Lenten Devotional
Image by Rebecca K Photography
By Morris DuBose, Trinity United Methodist Church A joke I know from my childhood takes a look at the idea that it doesn’t take much tweaking to get from dog to God. And maybe that joke was on to something. People are often looking for a way to understand God. To say that it isn’t easy would be the grossest of understatements. The conflicting imagery, fears, and opinions, from every different quarter, make it very difficult to put your faith in any clear idea of God. There are a lot of people who treat God as some Genie, paying the most attention to God during times of struggle and need. Offering earnest prayers to their magical friend when the going gets tough. When, however, if that thing is acquired or that crisis passes or becomes a permanent part of life, the people in this category find it challenging to maintain the same enthusiastic participation in their dialogue with God. Other people reflect on God as similar to the creator figure in a lesser-known Tolkien work, “The Silmarillion,” wherein all things are created, an order is established, and a series of rules that govern the universe are set down by an indifferent being who, upon completion disappears off for, what I imagine, is a divine vacation.

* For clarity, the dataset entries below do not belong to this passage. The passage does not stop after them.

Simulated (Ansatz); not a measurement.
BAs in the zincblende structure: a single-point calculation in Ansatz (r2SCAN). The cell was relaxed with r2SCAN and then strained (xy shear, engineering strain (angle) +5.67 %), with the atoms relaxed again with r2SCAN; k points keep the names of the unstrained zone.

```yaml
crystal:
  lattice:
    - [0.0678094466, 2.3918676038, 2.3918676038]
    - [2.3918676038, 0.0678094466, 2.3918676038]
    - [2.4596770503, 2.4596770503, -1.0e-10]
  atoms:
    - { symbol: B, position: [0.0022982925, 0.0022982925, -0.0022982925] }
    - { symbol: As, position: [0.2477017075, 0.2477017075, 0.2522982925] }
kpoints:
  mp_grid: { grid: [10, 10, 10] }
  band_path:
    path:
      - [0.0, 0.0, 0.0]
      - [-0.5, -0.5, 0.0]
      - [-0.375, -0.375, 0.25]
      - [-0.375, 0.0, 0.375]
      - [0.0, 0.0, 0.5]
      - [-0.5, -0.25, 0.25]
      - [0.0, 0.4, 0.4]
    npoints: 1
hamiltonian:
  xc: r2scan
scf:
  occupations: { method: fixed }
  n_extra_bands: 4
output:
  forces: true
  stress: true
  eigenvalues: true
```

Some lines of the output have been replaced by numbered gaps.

At the end of the day, I don’t know if, on this side of eternity I will know which of the two is closer to fact. But I have found an analogy far from either and closer to the joke of my childhood. Not that God is my pet, for as Aslan asserted, “I am not a tame lion.” And while it seems true that I cannot just command God here and there, there is a closeness reminiscent of a beloved dog. As in the relationship we develop with a beloved pet, in our times of celebration, they dance around our rooms with us, reveling in our joy, and seemingly deeply connected to our emotional outpouring. When we are sick, emotionally in tune pets wait at our side or cuddle up to us as a warm body. In our moments of emotional turmoil, at the ends of relationships, at the losses of jobs, at the failures and frustrations in our lives, the love of our dogs creates a space for us to nurture, care and reflect beyond ourselves in that moment. And to continue to feel love, appreciation, and enthusiasm for who we are, beyond any evidence to the contrary. Our dogs even go so far as to occasionally look into our souls and force us to reflect on the decisions that we’ve made that do not resemble our best selves. So while I don’t seek to assert that God is in fact a pet that we manage, if we understand our relationship to God more like the way that we understand our relationship to our dog, perhaps we will better appreciate God’s contribution in both our times of joy and our times of sorrow, but also our times of silence and shame, and the seemingly boring moments that can distract us the most. We can be aware that in all of those times, God walks beside us… and sometimes licks our face.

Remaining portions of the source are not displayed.